India awaits crucial court ruling on religious dispute

NEW DELHI, Mar 12: India held its breath today ahead of a Supreme Court ruling on a seemingly intractable religious dispute that goes to the very core of India's commitment to its secular constitution, reports AFP.

The highest court in the land will Wednesday hear a petition seeking a ban on plans by hardline Hindus to hold a special ground-breaking ceremony on Friday for a temple they wish to build in the northern town of Ayodhya.

The Hindus want to hold the ceremony on government land adjacent to the disputed site of a 16th century mosque that was torn down by Hindu zealots nearly 10 years ago.

A week of intense negotiations involving leaders of the Hindu and Muslim communities as well as Prime Minister Atal Behari Vajpayee and top cabinet ministers has made little headway in resolving the dispute.

A "compromise" formula put forward by the militant Vishwa Hindu Parishad (VHP - World Hindu Council), which is spearheading the temple construction drive in Ayodhya, was rejected by Muslim leaders. Since then the VHP and other right-wing Hindu groups have sent mixed signals as to how they might respond should Wednesday's Supreme Court ruling go against them.

Some insist that the judiciary has no say in religious matters and Friday's ground-breaking ceremony will go ahead come what may, while others have agreed to abide by the court's decision.

"If prevented, we will court arrest. Our programme will be extremely peaceful," VHP president Ashok Singhal told reporters in Ayodhya on Tuesday.

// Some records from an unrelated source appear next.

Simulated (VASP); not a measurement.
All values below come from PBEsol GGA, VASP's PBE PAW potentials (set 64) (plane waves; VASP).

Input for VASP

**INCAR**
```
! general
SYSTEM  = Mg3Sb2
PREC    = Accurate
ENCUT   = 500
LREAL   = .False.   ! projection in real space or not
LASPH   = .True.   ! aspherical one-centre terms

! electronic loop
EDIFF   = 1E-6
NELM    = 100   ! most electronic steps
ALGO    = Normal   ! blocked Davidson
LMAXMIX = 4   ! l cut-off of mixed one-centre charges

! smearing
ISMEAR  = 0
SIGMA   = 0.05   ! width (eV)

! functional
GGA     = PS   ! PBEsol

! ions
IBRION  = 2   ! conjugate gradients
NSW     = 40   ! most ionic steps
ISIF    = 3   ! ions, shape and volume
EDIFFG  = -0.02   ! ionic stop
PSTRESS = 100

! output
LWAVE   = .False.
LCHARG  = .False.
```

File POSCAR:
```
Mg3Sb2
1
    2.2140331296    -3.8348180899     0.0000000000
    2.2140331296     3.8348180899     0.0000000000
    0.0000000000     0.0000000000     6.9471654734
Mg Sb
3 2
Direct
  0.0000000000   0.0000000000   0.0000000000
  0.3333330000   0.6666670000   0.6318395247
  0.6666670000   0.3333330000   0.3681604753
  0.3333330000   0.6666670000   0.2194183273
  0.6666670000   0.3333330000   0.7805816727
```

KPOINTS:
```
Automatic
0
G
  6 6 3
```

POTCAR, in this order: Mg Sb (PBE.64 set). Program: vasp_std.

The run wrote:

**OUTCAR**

The looming showdown comes as India is still reeling from its worst outbreak of Hindu-Muslim sectarian violence in nearly a decade that claimed close to 700 lives in the western state of Gujarat. The unrest was triggered on February 27 by a Muslim attack on a train carrying Hindu activists back from Ayodhya. The religious dispute has posed a major challenge to Vajpayee and his ruling Hindu nationalist BJP party, which has been criticised by opposition parties and some allies within the coalition government of failing to take direct action to defuse the situation.

But the options open to the government are limited as it struggles to apply the tenets of India's secular constitution to a deeply emotive sectarian issue.

The two sides fighting for control of the temple-mosque site in Ayodhya are so firmly entrenched that any attempt by the government to impose a solution runs the risk of triggering a communal backlash.

Vajpayee said Monday that the government would prevent "any activity" in Ayodhya prior to the Supreme Court judgement.

But some critics say the prime minister is simply passing the buck.

"By putting it all on the court, the political leadership is not just failing to discharge its own responsibility, it is also being unfair to the judiciary," the Indian Express newspaper said in an editorial.

"The court is unjustly burdened with a matter that essentially requires political effort for a resolution," the Express said.

There is no guarantee that the Supreme Court will even accept the petition. In the past, it has refused to rule on matters it deems to lie outside its jurisdiction.

Should the matter be placed back in the lap of the government, Vajpayee will be left facing some stark choices.

The leaders of more secular-minded parties within his coalition said Monday that the government would have no choice but to "uphold the status quo" in Ayodhya, which would mean a confrontation with hardline Hindus intent on converging on the disputed site on Friday.

The BJP's authority as the dominant party in the coalition has already been undermined by a disastrous showing in state elections last month, and the Ayodhya row has only served to further weaken its position.

The stakes could hardly be higher. Some 2,000 people were killed in communal riots that followed the destruction of the Babri mosque in Ayodhya in 1992.